Kolbe

Thursday, August 14, 2025

Memorial of Saint Maximilian Kolbe, Priest and Martyr

(click here to listen to or read today’s scriptures)

Kolbe

Solitude is a way to get a little control over our own inner life. It’s not easy. Once we start spending time alone, we discover how chaotic our minds are. We start thinking about thousands of other things – what we should do, whom we are mad at.

When these thoughts come up, gently return to the center. Gradually if you really discover, for instance, that the Lord is your shepherd, you might be able to let go of a few things and be a lot more at peace. You don’t have to be filled with garbage. You can be more centered. – Henri Nouwen]

This was as true in 1894 as it is today. Nine year old Raymund Kolbe, born in Poland, knelt quietly in his bedroom, praying:

That night, I asked the Mother of God what was to become of me, a Child of Faith. Then she came to me holding two crowns, one white, the other red. She asked me if I was willing to accept either of these crowns. The white one meant that I should persevere in purity, and the red that I should become a martyr. I said that I would accept them both.

When he was 13, in 1907 Raymund with his brother Francis left home to study at a Franciscan seminary. He became Fr. Maximilian in 1914, the same year his ethnic German father was captured and hanged by Russians for illegal partisan activities.

Come here and listen to the words of the Lord, your God.

Fr. Kolbe felt a strong motivation to “fight for Mary” against enemies of the church. His first Rule of Life was, “I must become a saint, and a great saint.” He traveled as a missionary to Japan and founded a monastery on the outskirts of Nagasaki (shielded by a mountain, the monastery survived the atomic bomb dropped by the USA on August 9, 1945). Suffering from tuberculosis he returned to Poland six years later in 1936.

Always a temptation for more powerful nations around it, Poland was overrun and occupied by Nazi Germany in 1939, sparking the Second World War as Great Britain honored their treaty with the Polish people. Fr. Kolbe’s newspaper “The Knight of the Immaculate” offered strong criticism of the invaders:

No one in the world can change Truth. What we can do and should do is to seek truth and to serve it when we have found it. The real conflict is the inner conflict. Beyond armies of occupation and the hecatombs of extermination camps, there are two irreconcilable enemies in the depth of every soul: good and evil, sin and love. And what use are the victories on the battlefield if we ourselves are defeated in our innermost personal selves?

Kolbe was arrested in February 1941 for hiding at least 2000 Jewish people in his monastery and soon taken to Auschwitz as prisoner #16670.

After a few months Fr. Kolbe was allowed to write a letter to his mother:

Dear Mama, At the end of the month of May I was transferred to the camp of Auschwitz. Everything is well in my regard. Be tranquil about me and about my health, because the good God is everywhere and provides for everything with love. It would be well that you do not write to me until you will have received other news from me, because I do not know how long I will stay here. Cordial greetings and kisses, affectionately, Raymund.

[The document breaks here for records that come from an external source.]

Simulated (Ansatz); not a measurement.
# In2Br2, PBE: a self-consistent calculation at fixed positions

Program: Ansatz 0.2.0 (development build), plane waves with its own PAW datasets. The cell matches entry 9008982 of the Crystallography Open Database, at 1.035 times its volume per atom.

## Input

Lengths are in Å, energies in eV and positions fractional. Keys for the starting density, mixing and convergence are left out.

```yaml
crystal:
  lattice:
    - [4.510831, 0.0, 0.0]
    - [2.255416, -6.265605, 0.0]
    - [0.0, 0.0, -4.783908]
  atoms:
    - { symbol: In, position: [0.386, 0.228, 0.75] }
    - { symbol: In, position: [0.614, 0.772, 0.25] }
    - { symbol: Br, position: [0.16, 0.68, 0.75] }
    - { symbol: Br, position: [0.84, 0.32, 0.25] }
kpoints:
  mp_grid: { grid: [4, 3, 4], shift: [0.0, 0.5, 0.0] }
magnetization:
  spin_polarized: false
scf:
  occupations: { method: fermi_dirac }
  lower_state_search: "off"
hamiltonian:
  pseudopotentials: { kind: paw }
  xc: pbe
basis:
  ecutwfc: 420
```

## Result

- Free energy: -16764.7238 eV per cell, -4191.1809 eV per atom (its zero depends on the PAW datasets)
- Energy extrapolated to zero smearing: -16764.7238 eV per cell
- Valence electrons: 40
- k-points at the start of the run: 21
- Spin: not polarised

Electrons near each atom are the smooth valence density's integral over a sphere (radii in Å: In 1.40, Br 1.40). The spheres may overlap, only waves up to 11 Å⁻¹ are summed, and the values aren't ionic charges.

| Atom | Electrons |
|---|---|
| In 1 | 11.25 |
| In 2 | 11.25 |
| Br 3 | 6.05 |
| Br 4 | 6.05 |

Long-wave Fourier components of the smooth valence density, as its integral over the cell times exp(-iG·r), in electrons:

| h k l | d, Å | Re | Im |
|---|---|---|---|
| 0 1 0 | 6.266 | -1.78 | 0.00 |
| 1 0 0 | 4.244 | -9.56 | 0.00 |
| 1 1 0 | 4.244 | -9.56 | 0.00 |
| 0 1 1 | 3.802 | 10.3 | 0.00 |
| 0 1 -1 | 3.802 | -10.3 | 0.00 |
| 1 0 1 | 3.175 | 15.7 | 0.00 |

A few months later three prisoners escaped from the camp and in response the Nazi commander ordered 10 men starved to death in an underground bunker …

When one of the selected men, Franciszek Gajowniczek heard his name he cried out “My wife! My children!” At this point, Kolbe volunteered to take his place.

The Nazi commander replied, “What does this Polish pig want?”

Father Kolbe pointed with his hand to the condemned Franciszek Gajowniczek and repeated: “I am a Catholic priest from Poland; I would like to take his place because he has a wife and children.”

Rather surprised, the commander accepted Kolbe in place of Gajowniczek. Gajowniczek later said:

“I could only thank him with my eyes. I was stunned and could hardly grasp what was going on. The immensity of it: I, the condemned, am to live and someone else willingly and voluntarily offers his life for me – a stranger. Is this some dream?”

After two weeks six of the prisoners had died from dehydration and starvation. Kolbe and the other three received lethal injections to kill them. The priest, who had led the prisoners in prayer and singing every day, lifted his left arm to receive the poison,and died on this day 84 years ago.

Why is it, O sea, that you flee?

O Jordan, that you turn back?

You mountains, that you skip like rams?

You hills, like the lambs of the flock?

His brother Francis followed his father into partisan warfare and died in Buchenwald in 1945. The second Francis, saved from death by Kolbe’s request to replace him, lived to attend the saint’s canonization in 1982. He died in 1995, aged 93.

Let your countenance shine upon your servant, O Lord.